Signature Bank Shows Progress with Balance Sheet Transformation

Joseph DePaolo is eager to set Signature Bank's naysayers straight.

Early last year, some analysts wondered if the New York company, where DePaolo is chief executive, could maintain its torrid earnings streak, given a reliance on residential mortgage-backed securities. But the $17.5 billion-asset company continued to post strong numbers last year.

Signature (SBNY) did so in part by expanding into equipment financing and pursuing more multifamily loans. Total loans rose 40% in the fourth quarter compared to a year earlier, to $10 billion, more than offsetting securities prepayments that had analysts on alert.

"Some speculated that our record string of quarters would come to a crashing halt, but instead we set … more record quarters," DePaolo says.

Loan growth means less reliance on mortgage-backed securities. At Dec. 31, loans made up 57% of total assets, compared to 49% a year earlier. In comparison, securities available for sale made up 35% of total assets, compared to 44% a year earlier.

DePaolo says the key to Signature's growth is its ability to lure teams of commercial lenders from rival banks. They come with entire client relationships: loans, deposits and investments.

Four teams joined last year, and seven in 2011. "Even teams we hired over five years ago are still bringing clients over from other institutions, when their loans start to mature and they need to refinance," DePaolo says.

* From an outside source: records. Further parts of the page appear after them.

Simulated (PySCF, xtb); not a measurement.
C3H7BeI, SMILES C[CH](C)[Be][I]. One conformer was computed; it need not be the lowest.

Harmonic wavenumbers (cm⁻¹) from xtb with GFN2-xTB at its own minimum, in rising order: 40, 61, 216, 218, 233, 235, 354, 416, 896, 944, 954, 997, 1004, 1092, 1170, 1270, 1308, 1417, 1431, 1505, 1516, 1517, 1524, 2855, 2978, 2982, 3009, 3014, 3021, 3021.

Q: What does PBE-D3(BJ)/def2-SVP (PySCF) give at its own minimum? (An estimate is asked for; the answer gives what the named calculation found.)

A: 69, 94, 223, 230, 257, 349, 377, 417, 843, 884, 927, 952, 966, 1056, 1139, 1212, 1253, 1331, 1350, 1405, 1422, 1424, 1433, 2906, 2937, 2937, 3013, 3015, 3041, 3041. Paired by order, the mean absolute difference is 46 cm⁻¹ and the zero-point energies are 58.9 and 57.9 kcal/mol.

Loan growth has padded earnings. Signature's net income in the fourth quarter rose 25% from a year earlier, to $50.1 million.

Signature should add $2.2 billion in loans and $1.4 billion in deposits in 2013, DePaolo said during a Jan. 22 conference call to discuss fourth-quarter results.

"They don't buy whole companies. They buy teams, so there's no goodwill on the books," says Christopher McGratty, an analyst at Keefe, Bruyette & Woods. "They are firing on all cylinders and we expect 30% loan growth in 2013."

Signature is the "brightest earnings momentum opportunity" for Peyton Green, an analyst at Sterne Agee. He says the equipment finance group is one way Signature should be able to keep its growth engine going. True to form, DePaolo entered the business by hiring a team from Capital One Financial (COF). That group booked about $750 million in loans last year.

Signature, like every bank, continues to battle against artificially low interest rates. It yield on interest-earning assets fell 22 basis points in the fourth quarter, compared to a year earlier, to 4.16%. The yield on its securities portfolio was just 3.19% in the fourth quarter, so booking more loans is certainly helpful.

Signature's net interest margin compressed by just 2 basis points in the fourth quarter compared to a year earlier, to 3.53%. And DePaolo said during last month's conference call that Signature still has "a lot of runway" to lower deposit costs.

"In years past they had significant excess deposit growth that went into bonds," Green says. "They still may have excess deposit growth … but now they are funding loans instead of securities and their margins are holding up much better than others."

Signature will continue to emphasize deposits, which rose 20% in the fourth quarter compared to a year earlier, $14.1 billion. "We always have been a deposit-first bank," DePaolo says.

"We also know our shareholders need us to transform the balance sheet," he says. "We still want to make sure what funds those loans are low-cost operating deposits."

Investors have rewarded Signature's efforts. The company's stock has doubled in the last five years, compared with a 50% decline for the overall banking sector.

"Some banks like to focus on loan growth and then they'll find the deposits to fund that growth," says Andy Stapp, senior vice president of research at BGB Securities. Signature "has taken the position that deposits are a sticky, low-cost source of funds that has value within itself."

Signature can keep adding loans mainly by poaching talent in the business-rich New York area, but DePaolo says the pie itself has yet to grow larger. He says October's Hurricane Sandy further challenged an already sputtering economy.

"However, we're running our institution as if it were always cloudy and not sunny," he says.